What about India?
India is more of a domestic news story. While the rest of Asian markets will react to this development, India will not be impacted much. In India, there will be a huge noise around the state election, which in my view, are not relevant for the general elections as they will be contested on local issues. The state elections are much more important for the opposition parties than for the Bharatiya Janata Party (BJP). The Congress needs to prove that it can demonstrate an electoral challenge to the Narendra Modi – led BJP. There will be a lot of volatility in the Indian markets till the general election outcome is known. The key data point, however, to watch is the bond fund inflows given what we saw in September.
Have the recent developments prompted you to change your allocation to Indian equities?
No, I am not changing my India allocation just yet. I reduced the stance from triple overweight to double overweight at the start of calendar year 2018 (CY18). Exposure to energy stocks is a must for those who want to be overweight India now. The biggest risk for India is if oil prices go up. My opinion is that Saudis do not have as big oil reserves as they claim. As a result, I don’t think they have the ability to raise production.
So, what will make you rejig your allocation to India?
I will increase my allocation if I see evidence of a pick-up in investment cycle, which I expect next year now. By 2019, there will be a pick up in the investment cycle, which means that India will become contra-cyclical at that point in time. But in the meantime, we have the risk that oil-related risk.
The other issue that has caused some concern is the tussle between the Indian government and the Reserve Bank of India (RBI). How do you interpret this?

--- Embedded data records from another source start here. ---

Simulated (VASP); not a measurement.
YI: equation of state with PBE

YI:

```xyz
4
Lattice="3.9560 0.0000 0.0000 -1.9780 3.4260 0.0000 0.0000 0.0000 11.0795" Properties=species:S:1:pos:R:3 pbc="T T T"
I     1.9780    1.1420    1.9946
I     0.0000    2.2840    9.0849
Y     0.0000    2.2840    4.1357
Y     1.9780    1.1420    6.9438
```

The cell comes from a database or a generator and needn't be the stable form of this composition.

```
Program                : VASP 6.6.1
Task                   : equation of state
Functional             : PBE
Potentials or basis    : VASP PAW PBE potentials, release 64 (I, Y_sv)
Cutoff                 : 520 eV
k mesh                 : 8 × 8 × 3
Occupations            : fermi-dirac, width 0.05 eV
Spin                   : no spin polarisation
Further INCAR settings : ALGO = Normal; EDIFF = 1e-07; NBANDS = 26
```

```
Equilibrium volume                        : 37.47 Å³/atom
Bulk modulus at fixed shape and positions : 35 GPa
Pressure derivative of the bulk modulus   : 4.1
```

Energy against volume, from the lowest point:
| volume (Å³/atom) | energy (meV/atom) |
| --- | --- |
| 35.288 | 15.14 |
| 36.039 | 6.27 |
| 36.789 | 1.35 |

The monetary policy in India is too tight, and I do agree with the government on this. The real rates are very high relative to headline inflation. The core inflation, on the other hand, is higher. But, the RBI’s monetary policy is based on headline inflation. So, the monetary policy is too tight. If the RBI is also tracking the core CPI (consumer price inflation), they should say so explicitly to the market. Personally, I am sympathetic to some of the criticism. The biggest risk to inflation and rupee is the externalities of the US dollar. I hope the tightening by the US Federal Reserve (US Fed) will end next year, in which case the dollar pressure will ease.
How have an exposure to banks and non-bank finance companies (NBFCs) in your Asia ex-Japan portfolio. Have the recent developments nudged you to trim this?
The development was a disaster. Up till August – end, my portfolio was performing well despite 2018 being a bad year. But this single event has clearly trashed these stocks, particularly on a one-month view. I still have an open mind on what to do with the bank and NBFC stocks in India.
The government has strengthened norms for credit rating agencies as well post the development. Your thoughts here?
Yes, the bigger issue in all this is about the credit agencies. Investors will not take them seriously. It is a big deal that a triple-A rated company defaulted on the bond payment. This coincided with the announcement the tenure of a particular bank’s chairman not being renewed. This was a double-whammy for the Indian financial sector. It is not only about the rating agencies, but about the Indian government as well. That apart, where were the regulators amid all this? This is a legitimate criticism of the regulators from the government.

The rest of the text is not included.